Director: Howard J Ford & Jon Ford
Starring: Robert Freeman and Prince David Oseia
Certificate: 18
Running Time: 101 minutes
DVD Release Date: 10 October
Lieutenant Brian Murphy (Robert Freeman) is on the last evacuated plane out of an unnamed African city, following what appears to be a worldwide zombie apocalypse. The plane crashes and he’s the sole survivor, washing up on a coast and facing a long trek across unforgiving landscapes to get to safety. Along the way he meets up with Sergeant Daniel Dembele (Prince David Osei), a soldier whose village has been torn apart by zombies and who is now on the trail of his son and they decide to join forces, heading for a military base in the north.
And that, pretty much, is it. A zombified road movie, filmed on location in Burkina Faso, Ghana and the Sahara Desert, this is a beautiful film to look at and every opportunity is taken to show the wide vistas and glorious sunrises/sunsets (several key scenes are shot at ‘golden hour’). Unfortunately, it’s terribly, unforgivably slow.
The zombies – and there are a lot of them – are old-school shamblers and that’s nice to see. However, with the vast open spaces on show here, slow zombies are not something to be particularly afraid of. Plus the director and editor (same person) keep showing the walking dead, wandering into shot, as if we’d forgotten what the threat is: because it is very easy to forget, since this is terribly, unforgivably slow.
The acting is okay, for this kind of thing, though nobody on screen will win any awards. The music is sparse, but well used and the effects, on the whole, are very good with some nice cuts between prosthetics and CGI that are quite shocking at times. However, the film really falls down with the pacing. Whether to highlight the unseen-before locations or for other reasons it’s hard to fathom, Murphy spends a lot of time walking from point A to point B and, once he falls in with Dembele, they spend a lot of time driving from point A to point B. Conversation is limited, but we are treated to long, long two-shots of the leads in the cab of their little truck as they trundle along.

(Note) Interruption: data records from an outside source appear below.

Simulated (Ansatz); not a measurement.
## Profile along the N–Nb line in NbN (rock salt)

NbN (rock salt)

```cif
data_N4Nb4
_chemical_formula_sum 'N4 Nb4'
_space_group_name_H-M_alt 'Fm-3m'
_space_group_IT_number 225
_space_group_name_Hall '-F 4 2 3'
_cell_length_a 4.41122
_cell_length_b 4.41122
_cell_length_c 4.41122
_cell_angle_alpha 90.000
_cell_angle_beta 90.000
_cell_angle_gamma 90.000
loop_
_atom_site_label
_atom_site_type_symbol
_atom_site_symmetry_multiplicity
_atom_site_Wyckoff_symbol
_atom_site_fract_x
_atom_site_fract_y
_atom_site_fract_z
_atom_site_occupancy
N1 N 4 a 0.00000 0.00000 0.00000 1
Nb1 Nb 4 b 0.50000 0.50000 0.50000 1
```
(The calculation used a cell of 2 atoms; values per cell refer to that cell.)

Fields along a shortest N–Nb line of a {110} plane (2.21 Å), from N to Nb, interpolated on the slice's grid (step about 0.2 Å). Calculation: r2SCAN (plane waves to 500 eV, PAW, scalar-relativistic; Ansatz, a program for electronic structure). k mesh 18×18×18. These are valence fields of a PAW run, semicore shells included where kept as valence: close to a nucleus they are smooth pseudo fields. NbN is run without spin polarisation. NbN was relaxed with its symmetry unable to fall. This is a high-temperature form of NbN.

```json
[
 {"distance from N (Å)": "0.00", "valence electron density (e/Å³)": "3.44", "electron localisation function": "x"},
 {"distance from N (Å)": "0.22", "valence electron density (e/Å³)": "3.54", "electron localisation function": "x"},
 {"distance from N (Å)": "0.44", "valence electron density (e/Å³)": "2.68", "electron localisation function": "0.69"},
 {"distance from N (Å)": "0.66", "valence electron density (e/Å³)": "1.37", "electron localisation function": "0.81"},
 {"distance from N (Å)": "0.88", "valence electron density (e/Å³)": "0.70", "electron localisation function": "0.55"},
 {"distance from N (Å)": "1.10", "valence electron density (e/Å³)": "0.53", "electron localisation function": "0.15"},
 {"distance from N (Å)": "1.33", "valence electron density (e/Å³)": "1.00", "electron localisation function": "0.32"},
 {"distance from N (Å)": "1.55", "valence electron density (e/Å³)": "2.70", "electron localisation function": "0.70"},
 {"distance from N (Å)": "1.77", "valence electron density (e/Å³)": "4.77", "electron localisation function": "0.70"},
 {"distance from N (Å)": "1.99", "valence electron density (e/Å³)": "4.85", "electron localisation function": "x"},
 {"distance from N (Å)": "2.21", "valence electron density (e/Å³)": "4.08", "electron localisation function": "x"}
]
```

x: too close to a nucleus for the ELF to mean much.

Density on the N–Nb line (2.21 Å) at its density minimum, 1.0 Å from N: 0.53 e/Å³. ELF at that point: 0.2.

Perhaps it’s because the Ford Brothers undertook a lot of jobs on the project – co-directing, camera operating, editing (Howard), steadicam (Jon) – that they were left to their own devices where what was really needed was for someone to come in and suggest cutting out at least twenty minutes, if not more, from the production. Not a bad film, by any stretch of the imagination and it does try to be different, but the pace will put off anyone other than ardent zombie completists.